2011 The year of Eco-Friendly Fair-Trade Fashion?

Pictured above: A dress from H&M’s Conscious Collection and YSL’s Muse 2 Artisanal Bag.

Eco friendly fashion is nothing new, however the designs and ranges of what is available are growing. More importantly, designers are also looking to implement fair-trade conditions in the production of their pieces. From H&M’s Conscious Collection, the capsule collection from Pure Threads (collaboration between Harry Potter star Emma Watson and Alberta Ferretti) the Made for Mimco collection and YSL’s Muse 2 Artisanal bag, fashion is going green.

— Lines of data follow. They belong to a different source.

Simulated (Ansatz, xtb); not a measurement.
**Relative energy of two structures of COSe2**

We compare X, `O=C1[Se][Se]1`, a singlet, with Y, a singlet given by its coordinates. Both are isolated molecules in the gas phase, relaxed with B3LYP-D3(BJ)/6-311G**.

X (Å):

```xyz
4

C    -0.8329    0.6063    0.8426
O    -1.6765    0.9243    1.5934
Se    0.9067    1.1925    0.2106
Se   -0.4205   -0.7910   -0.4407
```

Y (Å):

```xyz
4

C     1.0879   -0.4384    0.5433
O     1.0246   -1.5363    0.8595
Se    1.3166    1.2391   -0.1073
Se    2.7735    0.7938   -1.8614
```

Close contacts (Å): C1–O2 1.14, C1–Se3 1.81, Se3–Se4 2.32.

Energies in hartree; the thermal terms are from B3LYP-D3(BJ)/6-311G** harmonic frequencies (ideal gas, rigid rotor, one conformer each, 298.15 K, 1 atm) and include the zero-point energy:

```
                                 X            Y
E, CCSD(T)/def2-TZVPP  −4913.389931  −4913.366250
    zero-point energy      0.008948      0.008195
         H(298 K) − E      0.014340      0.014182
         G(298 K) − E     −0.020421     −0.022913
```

H&M’s SS 2011 Conscious Collection hit stores on April 14 and picked up on the all-white trend seen at Dolce and Gabana’s SS 2011 show. Ann-Sofie Johansson, H&M’s head of design says “shades of white are the season’s biggest fashion trend. White creates a romantic feel, but it is also the basic colour in a sporty, relaxed style and in a preppy tailored look for men”. The women’s collection has touches of lace and Broderie Anglaise on blouses, tunics and t-shirts. While dresses and skirts are tiered, giving a floaty, ethereal feel to the collection. There are also hints of blush, cream, nude and grey, with one of the best pieces of the collection being a tailored blazer – perfect from desk to dinner.

Johansson also said eco fashion is “not just about organic cotton anymore, the possibilities for creating a complete fashion statement with eco smart materials are huge now.” There is a distinct focus on sustainability too, and the way materials are cultivated that are used in clothing. The H&M collection uses materials such as organic cotton, Tencel, recycled polyester, wool, polyamide or cotton and organic linen. Organic cotton is cultivated without the use of chemical pesticides and fertilizers which means that it is less polluting for the environment.

This approach is similar to the one taken by Alberta Ferretti and Emma Watson in the Pure Threads capsule collection. “This collection is completely organic, from the picking and spinning of our cottons to the washing, weaving and dying of our textiles” Ferretti said. The collection contains 5 pieces: two dresses, one shirt, one pair of shorts, and one maxi skirt. Inspiration was taken from style icon Jane Birkin with the skirt being tired and the denim shorts and dresses having detailed embroidery and lace. In an interview with Women’s Wear Daily Emma said she was pleased “that a luxury brand such as Alberta Ferretti has decided to create ecological clothes. I believe this is a big step forward for all of the international fashion industry, but also an important step for an increased sensitivity to the problem of ecology.” Also, part of the proceeds will go to People Tree, a charity that Emma designed a line for last year, and who promote fair-trade practices.

Pictured above: A dress from the Pure Threads collection and jewellery from Mimco’s Made collection.

Iconic French fashion house YSL have also begun to implement fair-trade practices, as promoted by People Tree, with the creation of the Muse 2 artisanal bag. Working with women from the Gafreh organisation in Burkina Faso, the Muse 2 bag is made completely from recycled materials, specifically plastic and cotton. So far only 60 pieces have been made and are available exclusively from the YSL Paris store.

Last but not least, more Australian designers are starting to promote fair-trade practices too. Mimco has recently collaborated with the international fair-trade fashion brand Made to produce a jewellery line. Made works with artisans in Nairobi using local and recycled materials such as recycled glass, olive wood beads, gold plated steel chains, bone and leather. The Made for Mimco range is available online and includes stunning hand-made necklaces, earrings, bracelets and also leather pouches.

With only a small number of pieces available (14 to be exact), similar to the Pure Threads collection and YSL bag, we hope that this is just the beginning of many greener and cleaner fashion collaborations.

Do you think these collaborations from fashion fashion, mid-range and high-end fashion is a sign of fashion moving towards a more eco-friendly future?


By Katie Hill.

Katie Hill loves writing about fashion from all over the world. A self-confessed shopaholic, she is always seeking out the lastest news and newest trends.

1 Comment

  • Inger says:

    Hi Katie
    Thanks for a great article on fair trade fashion.
    I would hope we are at the beginning of a slowly-growing trend towards fair trade and ethical production of clothing, particularly in a trend based niche such as fashion.
    People such as Emma Watson and Safia Minney have done such wonderful things to bring Fair Trade garments out of the hemp sack phase and into the fashion world.
    Lets hope it is simply the start of something bigger as consumers become more aware and start to buy from the heart.